Arlington police chief reports crime rate continues to fall
03/04/2014 8:59 PM
03/04/2014 9:00 PM
The city’s crime rate fell last year for a fourth straight year, Police Chief Will Johnson told the City Council on Tuesday.
Arlington’s crime rate, which is measured by the number of reported homicides, rapes, robberies, aggravated assaults, burglaries, thefts and vehicle thefts per 100,000 residents, was down 1.1 percent in 2013 from 2012.
Violent crimes, which make up about 11 percent of all reported crimes in Arlington, dropped 3.8 percent last year compared with 2012. Property crimes fell less than 1 percent because of a slight increase in reported thefts, with 263 more cases than a year prior.
“Since 2009, we have enjoyed a 26 percent decrease in the crime rate in our community, which has resulted in 6,000 fewer victims in our town,” Johnson said.
But even though violent crimes and property crimes overall are down, the city continues to wrestle with troubling trends in robberies, domestic violence, cybercrime and alcohol-related crashes, Johnson told the council.
Last year, Arlington police investigated 430 alcohol- and drug-related crashes and arrested 1,374 motorists on charges of driving while intoxicated. About 60 percent of the city’s traffic fatalities were linked to alcohol, Johnson said.
“The percentage of DWI-related fatalities in Arlington remains unacceptably high. We believe legislative support is required to change the status quo,” Johnson said.
The department continues to push legislators to allow sobriety checkpoints and mandatory ignition interlocks for DWI offenders.

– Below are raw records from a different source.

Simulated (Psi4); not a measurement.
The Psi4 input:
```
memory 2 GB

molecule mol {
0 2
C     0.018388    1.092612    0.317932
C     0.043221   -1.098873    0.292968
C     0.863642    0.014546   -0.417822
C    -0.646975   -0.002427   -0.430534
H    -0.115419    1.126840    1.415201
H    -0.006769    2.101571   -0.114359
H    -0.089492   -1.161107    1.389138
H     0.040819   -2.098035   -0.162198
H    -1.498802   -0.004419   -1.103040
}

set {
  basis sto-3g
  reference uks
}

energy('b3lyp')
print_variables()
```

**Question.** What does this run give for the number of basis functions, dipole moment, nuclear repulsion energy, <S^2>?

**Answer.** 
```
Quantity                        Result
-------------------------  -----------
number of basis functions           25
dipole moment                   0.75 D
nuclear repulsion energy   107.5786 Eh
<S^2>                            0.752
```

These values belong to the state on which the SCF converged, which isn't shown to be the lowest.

Robberies were up nearly 6 percent for the year. Half of Arlington’s 18 homicides were linked to domestic violence. And criminals are increasingly turning to the Internet to lure robbery victims, solicit prostitution or sell sex slaves, steal identities and make terroristic threats against schools and entertainment venues such as AT&T Stadium.
Officers will continue fighting those issues, among others, through collaborative intelligence-gathering and enforcement and by raising public awareness about those threats, Johnson said.
Social media are one platform the department, which has nearly 30,000 followers on its Facebook and Twitter accounts, relies on to stay connected with residents.
“We have to evolve our communication style to go where the people are and right now the people are in cyberspace. We have to engage them through whatever means are available to us and social media is one of those principle mechanisms,” Johnson said. “But with 380,000 residents in Arlington, we have our work cut out for us. We have to penetrate deeper in the community to ensure we have good communication with our residents.”
One of those recent messages has been a reminder to residents and visitors not to leave their valuables inside their vehicles in plain sight. North Arlington is the only one of the city’s four districts where crime increased, largely because of vehicle thefts at entertainment venues.
“If we can lock our cars and keep our valuables out of view and keep cellphones and computers away from visibility, we can reduce some of the auto burglaries in the north that are hampering us so much,” said District 1 Councilman Charlie Parker, who represents north Arlington.
Residents’ participation and police partnerships with faith-based organizations, charities and businesses continues to be a crucial asset in reducing crime, Johnson said. The city has 211 community watch groups and 274 Citizens on Patrol and Citizens on Patrol Mobile volunteers. Some of those volunteers help staff the portable surveillance towers that police set up in retail parking lots to deter car thefts and burglaries.
In 2013, about 265 active volunteers worked more than 38,000 hours, helping officers with tasks such as neighborhood and school patrols and customer service. These efforts saved the department nearly $427,000, according to the chief’s report.
“We cannot be successful without meaningful and effective partnerships throughout all the sectors within our community,” Johnson said.
For a second straight year, Arlington reported no homicides related to gang activity. The city also had a drop in gang-related shootings, down from 11 in 2012 to four last year, and shots fired, down from 18 in 2012 to eight last year.
Arlington police also recovered more than $6 million in property, mostly vehicles, in 2013.
But 2013 wasn’t all good news.
Police Detective Charles Lodatto was shot and seriously injured during the arrest of a teenager suspected of kidnapping and murdering a 6-year-old Saginaw girl. Veteran officer Thomas S. Kantzos was arrested and later sentenced to a year in prison as part of a federal investigation of illegal steroids. Another officer who was also under investigation, David Vo, committed suicide.
The department also faced increased media attention after a rash of homicides, including the brutal slaying of an 83-year-old woman who was carjacked and abducted from her own driveway.
“Last summer we were losing ground. Crime was up nearly 3 percent,. One of our detectives was nearly killed in the line of duty. The illegal actions of a few former actions caused the city to be viewed in a negative light,” Johnson said.
“And although our murder rate was consistent with previous years, we experienced four homicides within one week in the month of June that shocked the conscience of our community.”